Winding up, moving on

One of the cardinal rules of investing is to have an exit strategy before you commit any capital.

One of the cardinal rules of investing is to have an exit strategy before you commit any capital. The same principle holds true for your self-managed super fund. To get the most out of your fund you need to prepare for a smooth exit from the outset.

The most common reasons for closing a SMSF are death, disability, divorce and moving overseas. If you are in pension phase you may have withdrawn all your savings, or you may simply have lost interest in running your own fund.

Whatever the reason, your fund needs to be wound up correctly or you could face ongoing fees for audits, financial statements and annual returns.

Family matters

Having a clear exit strategy is especially important for couples where one person is the driving force behind the fund with a partner who is a passive member. If the more active member dies or becomes disabled, it can leave a burdensome responsibility for their partner at what is already a very difficult time.

Divorce does not necessarily trigger a wind-up, but may do without proper planning. The balance due to one partner can be paid into another super account or kept within the fund and paid out on retirement. But where assets need to be sold or transferred out of the fund there may be capital gains tax implications.
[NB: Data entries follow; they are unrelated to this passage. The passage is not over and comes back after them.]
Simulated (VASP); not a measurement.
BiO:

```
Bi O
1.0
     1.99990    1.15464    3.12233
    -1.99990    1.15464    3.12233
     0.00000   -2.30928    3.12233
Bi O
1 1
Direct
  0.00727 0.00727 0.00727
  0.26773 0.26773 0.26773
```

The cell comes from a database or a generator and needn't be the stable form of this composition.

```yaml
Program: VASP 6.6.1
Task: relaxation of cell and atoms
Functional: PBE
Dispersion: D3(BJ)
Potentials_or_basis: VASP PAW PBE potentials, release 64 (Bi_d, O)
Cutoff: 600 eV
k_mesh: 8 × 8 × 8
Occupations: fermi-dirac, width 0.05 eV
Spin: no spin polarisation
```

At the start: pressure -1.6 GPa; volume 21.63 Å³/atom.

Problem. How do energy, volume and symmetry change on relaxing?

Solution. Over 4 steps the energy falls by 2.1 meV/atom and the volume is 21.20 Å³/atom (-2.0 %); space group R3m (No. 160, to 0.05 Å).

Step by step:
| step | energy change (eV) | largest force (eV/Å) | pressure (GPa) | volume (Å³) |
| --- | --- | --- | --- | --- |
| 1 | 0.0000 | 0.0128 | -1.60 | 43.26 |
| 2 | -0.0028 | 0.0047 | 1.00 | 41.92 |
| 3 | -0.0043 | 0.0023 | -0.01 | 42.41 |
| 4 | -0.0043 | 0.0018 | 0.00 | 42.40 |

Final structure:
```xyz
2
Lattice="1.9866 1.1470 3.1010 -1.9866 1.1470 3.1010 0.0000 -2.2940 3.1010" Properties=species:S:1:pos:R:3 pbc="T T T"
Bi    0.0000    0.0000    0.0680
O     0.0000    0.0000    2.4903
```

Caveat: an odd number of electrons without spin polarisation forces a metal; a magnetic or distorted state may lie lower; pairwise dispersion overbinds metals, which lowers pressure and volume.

Similarly, the death of a member doesn’t automatically mean a fund must be closed. A SMSF can be used by up to four family members in perpetuity, with new individual trustees or directors of a corporate trustee.

Geared property

The growing popularity of geared property strategies can also come unstuck if your SMSF needs to be wound up prematurely. This strategy is typically used to buy an investment property with a limited recourse loan which is paid off over time so the property can be sold tax-free in retirement.

But if you need to sell the property before reaching pension phase you will have to pay capital gains tax. Unwinding the trust that forms part of a limited recourse borrowing arrangement can also be costly and time-consuming, especially if it has to be handled by a less experienced trustee.

If the more active member dies or is disabled and unable to make contributions to repay the property loan, the fund could be at risk of a loan default and forced sale at a time that may not be advantageous.

The best way to avoid a forced sale is to have adequate insurance cover for death and disability. In the case of divorce, the borrowing arrangement can continue for one of the members provided it is properly structured at the outset. By using a corporate trustee the departing member can simply resign as a director.

Heading overseas

Australians moving overseas can only access their super once they reach preservation age and retire. If you have your own SMSF and you leave Australia permanently you face the prospect of the Australian Taxation Office (ATO) ruling that your fund is non-complying.  If this happens your fund will be taxed at 45 per cent.

Unless 50 per cent of your fund’s trustees are Australian residents your fund is likely to be found non-complying. To avoid punitive tax you can appoint a nominee with an enduring power of attorney to be a trustee on your behalf during your absence or close the fund and transfer your savings into an APRA fund.

People who believe they may relocate overseas temporarily or permanently should understand the regulations and plan accordingly.

Exit check-list

When the decision is made to close your SMSF there are administrative steps that must be carefully managed and carried out in the right order to minimise costs and safeguard members’ benefits. The exact steps will depend on the circumstances of the wind-up, but the following is a general guide:

  • Check the trust deed for any special requirements regarding the winding up of the fund.
  • Obtain written agreement from all members to close the fund.
  • Ask each member how and where they want their benefits paid. If a member has preserved benefits and has not met a condition of release such as retirement, they must be rolled over into another super fund.
  • Value the fund’s assets and arrange for their transfer or disposal.
  • Prepare draft financial statements to determine each member’s benefits.
  • Arrange for a final audit and lodge a final annual return with the ATO.
  • Notify the ATO in writing when the fund is closed.
  • Once all fees are paid and any tax refund is received, close the fund’s bank account.

Wind-up costs vary widely, depending on your circumstances. Expect to pay a minimum of $1000 to close a fund with mostly cash investments and no outstanding tax issues. Costs are much higher for more complex investments, especially if capital gains tax is payable or actions are contested.

Sloppy record-keeping can lead to stamp duty and CGT headaches so it pays to be organised. Unlike income tax records, all records relating to super funds must be kept for at least 10 years.

Winding up a SMSF takes time and money. You owe it to yourself and your family to keep your records up-to-date. It may be worth seeking professional advice at the outset to ensure your fund is structured for an easy exit.